Our Students Deserve No Less | ED.gov Blog

Our Students Deserve No Less | ED.gov Blog:

Our Students Deserve No Less

(Official Department of Education Photo by Joshua Hoover)

“My chief message today is a sobering one,” said Secretary Duncan yesterday at the annual Federal Student Aid conference in Las Vegas, Nev. “I want to ask you, and the entire higher education community, to look ahead and start thinking more creatively—and with much greater urgency—about how to contain the spiraling costs of college and reduce the burden of student debt on our nation’s students.”

Duncan called for a national conversation on the issue, and noted that containing the cost of college and student debt will always be some of the most controversial and thankless work in all of higher education. He went on to explain that:

With higher productivity and better accountability, institutions of higher education can boost both quality and access and constrain costs, all at the same time. In the era of the knowledge economy, the urgency of controlling college costs is not at odds with the urgency of increasing college attainment. Both goals are necessary if society is to do all it can to help more Americans succeed and thrive in the global job market.

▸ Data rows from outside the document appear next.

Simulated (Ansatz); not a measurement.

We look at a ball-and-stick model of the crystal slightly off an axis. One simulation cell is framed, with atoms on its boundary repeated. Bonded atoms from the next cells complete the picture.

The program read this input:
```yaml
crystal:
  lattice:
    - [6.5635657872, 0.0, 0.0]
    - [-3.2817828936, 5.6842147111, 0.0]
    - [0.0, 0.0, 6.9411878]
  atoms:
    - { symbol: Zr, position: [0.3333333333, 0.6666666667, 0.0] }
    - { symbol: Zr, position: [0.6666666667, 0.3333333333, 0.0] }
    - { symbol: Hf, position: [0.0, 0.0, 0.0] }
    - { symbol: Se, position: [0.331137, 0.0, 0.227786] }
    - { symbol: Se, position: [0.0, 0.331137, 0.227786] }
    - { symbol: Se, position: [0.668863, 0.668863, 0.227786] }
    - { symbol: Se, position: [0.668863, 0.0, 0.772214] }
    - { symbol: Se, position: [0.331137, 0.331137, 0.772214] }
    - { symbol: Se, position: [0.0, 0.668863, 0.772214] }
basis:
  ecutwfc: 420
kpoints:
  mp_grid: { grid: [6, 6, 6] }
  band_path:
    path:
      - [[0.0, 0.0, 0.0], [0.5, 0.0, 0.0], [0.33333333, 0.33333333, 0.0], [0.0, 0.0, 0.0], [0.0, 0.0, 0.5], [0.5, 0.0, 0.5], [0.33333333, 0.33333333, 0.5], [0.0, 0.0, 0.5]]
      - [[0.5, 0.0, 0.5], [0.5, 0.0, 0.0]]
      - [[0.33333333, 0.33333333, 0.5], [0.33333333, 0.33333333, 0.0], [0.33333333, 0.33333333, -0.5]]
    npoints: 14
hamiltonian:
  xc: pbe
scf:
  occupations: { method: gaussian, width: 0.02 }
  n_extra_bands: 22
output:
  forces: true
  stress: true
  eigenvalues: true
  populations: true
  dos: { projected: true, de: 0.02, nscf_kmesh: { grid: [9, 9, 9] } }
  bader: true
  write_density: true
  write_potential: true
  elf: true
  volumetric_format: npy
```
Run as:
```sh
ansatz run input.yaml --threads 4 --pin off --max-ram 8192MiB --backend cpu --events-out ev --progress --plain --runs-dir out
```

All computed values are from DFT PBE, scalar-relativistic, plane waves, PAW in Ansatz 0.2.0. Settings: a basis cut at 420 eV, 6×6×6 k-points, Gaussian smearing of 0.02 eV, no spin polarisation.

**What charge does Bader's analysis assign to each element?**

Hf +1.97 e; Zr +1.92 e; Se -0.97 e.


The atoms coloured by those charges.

Duncan acknowledged that for too many students and families that the cost of college is a serious and growing problem. He pointed out the Obama Administration’s unprecedented commitment to helping students pay off their student debt, including the recently announced Pay As You Earn proposal to help make student loan debt more manageable. “All told, federal support for increased college access has expanded more in the last three years than at any period since the years following the passage of the GI bill,” the Secretary said.

To those in attendance at the conference, Secretary Duncan called for creativity and a commitment to help contain the growth of college costs and student debt. “Our students deserve no less,” he said.